In order to go anywhere, your mind and body have to be ready to go. I believe this is why most people don’t travel far from their home. We are not willing to leave behind the familiar to seek out the unfamiliar. For some of us, there is too much danger in the unknown.
In Mandela’s Long Walk to Freedom, he wrote how he remembered his childhood as a small one stick fighting with his friends in their village. It was one of the happiest times of his life. The only clothing they wore was a blanket across their shoulders. When he moved to a larger village, he had to dress differently and learn new customs. He missed his village, but the new places brought on new adventures and new opportunities.
Like Mandela as a child, those moments of learning create conflict for us. I know I hate being made to feel stupid for not knowing something. But I realize not all families have the same values or customs which makes you have to have a conversation with others about how things should function. We are too frightened to ask someone why they do things a certain way.
Everyone has gaps in their knowledge. We do not know everything about everyone. We all need to learn something from someone else. If we are fortunate, we are surrounded by people who can give us that information. Other times we have to do what we can with what we got. And this is where the adventure usually comes in.
I am a product of integration, which means I went to white schools most of my life. My parents did not go to white schools. So there were times when we would have a conversation about things they knew nothing about. It is difficult to advise a child when you don’t know what they are talking about. Yet my sisters and I learned to adapt. Many times we just handled it ourselves.
Example, my parents had no concept or idea of sending me to college once I graduated high school. But I decided I wanted to go and started investigating it. Many of the kids around me were going to college. It seemed like the logical thing to do. (I had no concept of going and getting a job which was probably their idea of what happens after you graduate high school.) There were times they looked at me like I was crazy, but I just thought they were dumb parents. I had no clue I was defying all of the odds against me.
Because I did not have a source of folk to ask questions, I forged ahead. My ignorance was bliss, and it worked for me. I also had no idea of college cost because I chose one of the most expensive universities in the area. And the truth is my parents were probably happy I was leaving their house. It was good to get rid of an obnoxious teenager.

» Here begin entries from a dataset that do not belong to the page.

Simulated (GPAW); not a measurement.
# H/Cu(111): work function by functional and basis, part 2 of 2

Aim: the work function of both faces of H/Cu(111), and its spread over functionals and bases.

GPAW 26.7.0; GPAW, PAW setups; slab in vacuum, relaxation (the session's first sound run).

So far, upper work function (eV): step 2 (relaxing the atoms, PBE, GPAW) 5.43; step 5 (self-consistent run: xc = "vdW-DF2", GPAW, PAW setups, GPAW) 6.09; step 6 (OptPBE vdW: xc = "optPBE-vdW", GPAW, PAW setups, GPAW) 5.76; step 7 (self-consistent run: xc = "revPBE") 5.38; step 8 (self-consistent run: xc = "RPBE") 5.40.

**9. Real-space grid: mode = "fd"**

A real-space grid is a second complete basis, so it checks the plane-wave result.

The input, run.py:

The truth is the journey starts in your head and heart. If it is not there, then your feet are moving for no purpose. If there is a fire inside of you, then it can get you through anything. If there is no intention behind what you do, then you are like snow blowing. You are moving here and there not sure where you will land.
My experiences during that time have taught me something about myself and my journey. Sometimes there are going to be gaps. It keeps you humble. You have to admit you don’t know something. You have to be willing to learn new things. Opportunity comes when you combine the two.